The early groundwork for this already has been laid. Last spring, Warner Music Group (WMG) added interactive booklets based on Apple's Quicktime software to about 75 albums sold on iTunes, providing photos and links to more multimedia content. The problem was it was also based on Flash technology, which the latest version of Quicktime disabled due to a security flaw.
There is additional activity on the mobile front. All labels are working with phone manufacturers on the "mobile album" concept — a bundled digital package that includes the full song, ringtone, wallpaper image and other assets for one price.
While a lyrics page is quite commonplace in the pages of a CD booklet, they are nonexistent with digital music files. In fact, most digital music services only let users search for songs by artist, track or album name. None have an integrated lyrics search tool, and you certainly can't download lyrics to your iPod or other device.
Slowly, things are changing. Yahoo Music last year launched the first publisher-authorized online lyrics search page thanks to Gracenote, which has taken on the task of untangling the Gordian knot of music lyrics publishing rights for service providers.
That search page isn't integrated with the Yahoo Music Unlimited service, though. What's lacking is an affordable way to attach those lyrics to the digital file of the song they belong to. Digital music services would have to pay an extra fee per download to offer that capability, and devices would have to add a new "lyrics" tab or some other functionality for users to subsequently access the words while the song plays.
Look for Gracenote and its service provider partners to develop exactly that in the year ahead.
Perhaps the most fundamental changes coming to album extras are in the liner notes. In a CD booklet, it's all well and good to list a bunch of people to thank and leave it at that. In the digital age, liner notes become far more interesting.
Rather than thanking so-and-so producer for doing such a great mixing job or their family for support, digital albums can provide behind-the-scenes footage of the producer and band at work, or perhaps a "making of" featurette, interview Q&A, family photos/video, etc.
One area to look for such innovation is with the CDVU+ and MVI formats created by Walt Disney and WMG, respectively. Technically these are multimedia CD formats, not digital music formats. But both represent a step toward expanding the way all involved view a music product.

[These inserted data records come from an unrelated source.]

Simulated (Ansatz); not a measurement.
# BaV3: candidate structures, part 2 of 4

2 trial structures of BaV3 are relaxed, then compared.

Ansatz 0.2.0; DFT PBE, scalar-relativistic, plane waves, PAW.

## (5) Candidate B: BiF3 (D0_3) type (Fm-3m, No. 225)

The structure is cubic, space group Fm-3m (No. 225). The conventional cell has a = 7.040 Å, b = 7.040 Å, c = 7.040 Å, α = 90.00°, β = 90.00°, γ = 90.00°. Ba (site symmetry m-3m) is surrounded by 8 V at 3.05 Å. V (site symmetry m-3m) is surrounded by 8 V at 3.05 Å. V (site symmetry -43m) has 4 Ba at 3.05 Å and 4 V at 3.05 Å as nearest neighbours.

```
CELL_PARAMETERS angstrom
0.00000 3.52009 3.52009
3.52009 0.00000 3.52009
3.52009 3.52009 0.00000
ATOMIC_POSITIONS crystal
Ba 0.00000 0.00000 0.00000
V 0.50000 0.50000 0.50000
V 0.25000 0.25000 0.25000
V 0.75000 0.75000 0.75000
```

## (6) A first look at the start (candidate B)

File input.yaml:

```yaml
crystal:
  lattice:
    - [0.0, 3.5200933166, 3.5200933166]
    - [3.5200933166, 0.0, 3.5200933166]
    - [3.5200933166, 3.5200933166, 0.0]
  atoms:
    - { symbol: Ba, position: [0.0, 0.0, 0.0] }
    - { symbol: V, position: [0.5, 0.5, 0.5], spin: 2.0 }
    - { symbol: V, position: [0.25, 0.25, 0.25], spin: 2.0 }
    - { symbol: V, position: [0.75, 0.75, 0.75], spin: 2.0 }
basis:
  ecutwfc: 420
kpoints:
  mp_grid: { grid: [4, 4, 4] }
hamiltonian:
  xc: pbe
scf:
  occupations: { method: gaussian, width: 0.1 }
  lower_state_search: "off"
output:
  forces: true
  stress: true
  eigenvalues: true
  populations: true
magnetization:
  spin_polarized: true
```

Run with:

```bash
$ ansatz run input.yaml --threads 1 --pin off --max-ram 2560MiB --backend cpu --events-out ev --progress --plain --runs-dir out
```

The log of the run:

Both add what can best be called "digital magazines" to a CD that, when inserted into a computer, allow fans to access videos, link to online features, lyrics and more. These physical products represent the bridge between old-school CDs and the digital future. As labels focus on selling more digital albums instead of individual tracks in the new year, expect them to learn from these experiments and begin creating similar all-digital packages as well.